Our API exposes a number of performance metrics, specifically:
Total used CPU time
Disk usage (for root device)
Memory usage (current and peak)
Swap usage (current and peak)
Network usage (bytes/packets sent/received)
That’s at the /1.0/containers/NAME/state endpoint and exposed in CLI by “lxc info NAME”.
We can add more stuff to this API as needed, so long as it’s something we can reasonably extract from CGroups or similar. Note that fetching this stuff is unfortunately very expensive, so fetching the information every 5 minutes or so is fine, but fetching it every second or so (like top would do) would cause so much load on your system that your results would be seriously affected.
I understand the issue about getting data every second. However, is it possible to create a mechanism (like RRD tool) to collect container stats (ie: every 3 or 5mins) that can be viewed offline?
Sure, you can use the “lxc info” output or the raw data from our API, poll that every x minutes and feed that to munin/prometheus/whatever other system you may want to use for graphing.
My containers are using a non-default storage pool in ZFS; is that why this is blank? Also, what does CPU usage represent: total processing time in seconds? Is there a way to get load, such as what top might show?
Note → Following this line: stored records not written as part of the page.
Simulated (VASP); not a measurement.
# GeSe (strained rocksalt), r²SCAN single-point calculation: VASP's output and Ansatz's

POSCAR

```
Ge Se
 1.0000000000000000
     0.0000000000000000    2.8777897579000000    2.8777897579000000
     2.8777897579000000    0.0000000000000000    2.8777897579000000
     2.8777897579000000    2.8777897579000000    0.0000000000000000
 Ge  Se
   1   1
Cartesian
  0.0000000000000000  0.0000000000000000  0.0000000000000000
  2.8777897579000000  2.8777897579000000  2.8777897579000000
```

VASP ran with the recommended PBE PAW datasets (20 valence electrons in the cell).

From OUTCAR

Ok, so looking at the code, the way disk usage works on btrfs is that it requires a quota group and as those can be expensive, LXD only sets them up when you set a size on your root device.
So it looks like that if you were to set a size on your root device, then the usage reporting should work.
This is btrfs-specific, zfs doesn’t have that problem and all other backend types just plain lack usage reporting.
Right as usual! I thought I was running my containers on the ZFS storage pool, but it was int the btrfs one. Moving to the ZFS pool shows the disk usage. Thanks again!